Syncsort Delivers Native Mainframe Hadoop, Spark Data

Syncsort simplifies mainframe big data access for enterprises seeking governance and compliance in Apache Hadoop and Apache Spark data.

big data

Syncsort, a provider of big data and mainframe software, has upgraded its DMX-h data integration software to enable enterprise organizations to work with mainframe data in Hadoop or Spark in its native format.

Syncsort delivered the new capabilities because some of its large enterprise customers—particularly those in financial services, banking, insurance and health care—needed to maintain their mainframe data in its native format for compliance purposes, the company said.

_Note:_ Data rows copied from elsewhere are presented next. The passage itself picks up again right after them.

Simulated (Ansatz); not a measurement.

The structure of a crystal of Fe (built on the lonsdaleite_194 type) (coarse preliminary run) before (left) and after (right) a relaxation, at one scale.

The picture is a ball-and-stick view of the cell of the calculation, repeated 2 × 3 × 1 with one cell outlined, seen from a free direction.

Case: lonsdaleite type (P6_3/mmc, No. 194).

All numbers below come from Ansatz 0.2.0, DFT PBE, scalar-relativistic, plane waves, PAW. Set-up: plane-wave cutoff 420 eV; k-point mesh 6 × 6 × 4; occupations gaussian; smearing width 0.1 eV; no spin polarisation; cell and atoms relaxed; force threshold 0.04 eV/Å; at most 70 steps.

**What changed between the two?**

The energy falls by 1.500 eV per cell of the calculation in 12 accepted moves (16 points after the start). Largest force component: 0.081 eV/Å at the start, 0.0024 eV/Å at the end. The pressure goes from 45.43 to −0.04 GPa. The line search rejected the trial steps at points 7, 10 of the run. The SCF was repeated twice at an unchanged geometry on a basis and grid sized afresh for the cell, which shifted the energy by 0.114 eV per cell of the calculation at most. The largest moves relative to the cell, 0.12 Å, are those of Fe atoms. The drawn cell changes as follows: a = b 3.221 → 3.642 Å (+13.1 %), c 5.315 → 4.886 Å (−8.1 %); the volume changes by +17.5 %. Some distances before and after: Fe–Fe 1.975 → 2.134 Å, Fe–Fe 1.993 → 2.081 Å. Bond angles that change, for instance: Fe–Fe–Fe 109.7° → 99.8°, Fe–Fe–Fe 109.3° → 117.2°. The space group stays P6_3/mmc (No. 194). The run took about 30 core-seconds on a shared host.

Tendu Yogurtcu, general manager of Syncsort's big data business, told eWEEK that while many of Syncsort's large enterprise customers want the scalability and cost benefits of Hadoop and Spark for their mainframe data, converting that data for the big data platforms presents compliance challenges because they are required to preserve the data in its original EBCDIC format.

"With this announcement we are basically saying that many of our use cases, which are based on our collaboration with very large customers in financial services, banking and insurance, where regulatory compliance is very critical, need access to their mainframe data in native format," Yogurtcu said. "They want to get access to this mainframe data. However, changing the data format can cause governance and compliance issues. This new feature involves making Hadoop understand this EBCDIC encoded mainframe record format."

The mainframe data has to remain in mainframe format for audit purposes or for archival purposes, she said.

Yogurtcu said that last summer Syncsort open-sourced some Apache Spark packages and mainframe connectors to make mainframe data available for interactive queries as Spark SQL. "And all of these moves, until now, required that that mainframe data be EBCDIC encoded in mainframe-specific format to be translated into something an open system can understand," she said.

The technology Syncsort open-sourced is an IBM z Systems mainframe connector for Apache Spark. The contribution enables enterprises to access and get new insights from their mainframe data with Apache Spark's analytics capabilities and Spark SQL. Yogurtcu said Syncsort is betting that Spark will play a major role in next-generation use cases including the Internet of things. This added to the company's push to transform mainframe data into a format that is easily understandable by Spark. Syncsort's mainframe connector for Spark is similar to the Apache Sqoop mainframe connector that Syncsort released as open source in 2014.

Moreover, based on results of a survey from January of this year, Syncsort identified Spark as one of the key hot trends for 2016. According to the survey, nearly 70 percent of respondents said they are most interested in Apache Spark. Interest in Spark surpassed interest in all other compute frameworks, including the recognized incumbent, MapReduce, which was noted by 55 percent of respondents.